Thursday, 5 January 2017

Flexing SQL muscle for parsing an MS db on OSX

This post is about using recursive SQL queries (or rather a single recursive query) to parse the MicrosoftRegistrationDB.reg file created by Microsoft office on Mac OSX systems.

A little background..

On OSX (mac), there is no registry. Most apps just use plist files instead to save local information. Microsoft Office leaves cache and configuration information in plist files like every other OSX application. However it also keeps a copy in this file – microsoftRegistrationDB.reg. The file can be found here –

/Users/research/Library/Group Containers/xxxxxxxxxx.Office/MicrosoftRegistrationDB.reg

This is an sqlite database which is a flattened version of the registry tree that office would create in windows under HKCU\Software\Microsoft\Office, the format of which is quite straight-forward and documented. Some useful MRU artifacts and configuration settings reside here.

The sqlite database has the same fields as in the registry, namely - key, key_last_modified_time, value_name, value_type and value_data. This is nicely arranged in the following table structure.

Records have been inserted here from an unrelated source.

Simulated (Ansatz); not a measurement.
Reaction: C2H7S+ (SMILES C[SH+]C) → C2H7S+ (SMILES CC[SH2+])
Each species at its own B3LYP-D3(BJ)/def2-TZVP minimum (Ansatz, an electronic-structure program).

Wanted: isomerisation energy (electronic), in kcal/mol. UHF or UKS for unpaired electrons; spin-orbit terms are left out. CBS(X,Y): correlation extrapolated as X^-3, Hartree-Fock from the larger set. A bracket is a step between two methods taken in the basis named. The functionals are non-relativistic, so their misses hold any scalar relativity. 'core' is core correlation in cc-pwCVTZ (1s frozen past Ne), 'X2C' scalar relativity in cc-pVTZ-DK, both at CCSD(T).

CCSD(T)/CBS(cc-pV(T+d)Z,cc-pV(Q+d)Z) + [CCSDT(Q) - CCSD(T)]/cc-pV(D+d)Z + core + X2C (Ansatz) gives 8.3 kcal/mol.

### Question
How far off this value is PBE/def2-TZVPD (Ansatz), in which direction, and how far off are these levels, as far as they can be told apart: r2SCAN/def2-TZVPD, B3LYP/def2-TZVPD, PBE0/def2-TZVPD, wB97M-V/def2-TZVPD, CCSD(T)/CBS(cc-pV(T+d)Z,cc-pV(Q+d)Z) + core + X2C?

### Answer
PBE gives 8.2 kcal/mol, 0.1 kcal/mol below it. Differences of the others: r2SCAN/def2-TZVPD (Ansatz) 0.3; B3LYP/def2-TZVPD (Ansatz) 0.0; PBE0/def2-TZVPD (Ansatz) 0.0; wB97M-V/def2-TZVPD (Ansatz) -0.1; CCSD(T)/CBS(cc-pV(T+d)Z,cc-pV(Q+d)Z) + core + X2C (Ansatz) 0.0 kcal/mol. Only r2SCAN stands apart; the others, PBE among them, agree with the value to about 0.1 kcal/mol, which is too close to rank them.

Figure 1 - Database table schema

Pulling the data out is fairly simple in SQL. However, if you wish to recreate _all_ the registry paths from the flattened tree, then it’s a bit more involved. In the HKEY_CURRENT_USER table, each key has a single entry and along with the key name, you have the parent key reference. As an analyst, you would like to get full key path (i.e. HKCU\Software\Microsoft\...) for every value. There lies the problem. To recreate the paths for every single registry value, you would have to run several individual SQL queries, each query would fetch a key’s parent, and you keep doing that till you reach the ROOT of the tree. You could do this in a recursive function in python. Or you can let SQL do the recursion by running a recursive query. Sqlite supports recursive queries. You can read up about recursive queries in sqlite here and here.

The Final Query

SELECT t2.node_id, t2.write_time, path as Key,
  HKEY_CURRENT_USER_values.name as valueName,
  HKEY_CURRENT_USER_values.value as value,
  HKEY_CURRENT_USER_values.type as valueType from
(
  WITH RECURSIVE
    under_software(path,name,node_id,write_time) AS 
    (
      VALUES('Software','',1,0)
      UNION ALL
      SELECT under_software.path || '\' || HKEY_CURRENT_USER.name,
          HKEY_CURRENT_USER.name, HKEY_CURRENT_USER.node_id,
          HKEY_CURRENT_USER.write_time
        FROM HKEY_CURRENT_USER JOIN under_software ON
          HKEY_CURRENT_USER.parent_id=under_software.node_id
        ORDER BY 1
    )
  SELECT name, path, write_time, node_id FROM under_software

as t2 LEFT JOIN HKEY_CURRENT_USER_values on
  HKEY_CURRENT_USER_values.node_id=t2.node_id;

Here the ‘WITH RECURSIVE’ part will perform the recursive querying for every value item. It will create the full key path for that value. The line:
SELECT under_software.path || '\' || HKEY_CURRENT_USER.name’ will concatenate the parent key path with the sub-key name using backslash as separator. The double-pipe ‘||’ is the concatenate operator. The 'ORDER BY 1' is not really necessary, but this makes it sort the output by the first parameter to the recursive function, i.e, path.

A python script to do this automatically is available here. This script will run the recursive query on the database and then provide both a csv and a plist as output. I chose to output as a plist too because this data is best viewed as a tree as shown below.

Figure 2 - Sample plist produced by script (viewed in plist Editor Pro)